Earth, Air and a Memory of Water
For the theme of Elements I decided to work with a recent trip across the Great Western Desert – the Sahara. We drove from the oasis of Bahariya to the Gilf Kebir – a plateau the size of Belgium at the junction of Libya Sudan and Egypt. The trip took sixteen days, five 4 wheel drive vehicles, and we had to carry all petrol, water, and food on the cars. We saw no other car in that time, and the only people were desert police in one distant post. The desert almost became a living thing, the main player on the trip and the element of earth seemed to dominate.
I thought of it at first as a series on earth – with the changing landscape and colours as we drove across it. Then I realised that the sky was a continual backdrop, so I thought of the series as Earth and Sky.
I realised each item I used in the lowest panel has in some way an echo of water.
Each piece has:
- The sky as the top panel.
- A Victorian-style charcoal drawing of the desert below, showing the colours on the day that we drove across it.

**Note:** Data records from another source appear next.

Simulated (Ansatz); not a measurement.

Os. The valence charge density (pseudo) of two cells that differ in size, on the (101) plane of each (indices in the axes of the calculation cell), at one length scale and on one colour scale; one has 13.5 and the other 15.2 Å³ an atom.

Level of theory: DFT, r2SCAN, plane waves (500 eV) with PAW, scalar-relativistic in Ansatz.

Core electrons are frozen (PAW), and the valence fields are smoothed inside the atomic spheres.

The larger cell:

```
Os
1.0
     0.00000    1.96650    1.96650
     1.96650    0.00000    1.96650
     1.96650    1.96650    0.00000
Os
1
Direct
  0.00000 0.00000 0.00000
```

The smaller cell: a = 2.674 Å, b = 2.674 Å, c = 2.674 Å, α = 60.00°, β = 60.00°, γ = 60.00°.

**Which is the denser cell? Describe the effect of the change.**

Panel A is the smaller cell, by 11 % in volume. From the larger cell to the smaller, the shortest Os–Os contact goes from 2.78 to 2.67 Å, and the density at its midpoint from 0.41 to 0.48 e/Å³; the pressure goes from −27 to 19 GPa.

- A grid of crosses to relate to the maps we followed and the way that we continually compared what we saw to what we knew – contextualising what we saw to fit a western construct.
- A low section which represents the earth we walked on and the things we found on it. The marks of previous peoples were on rock walls or on the ground. I wanted viewers to have to bend to see what was there – as we did.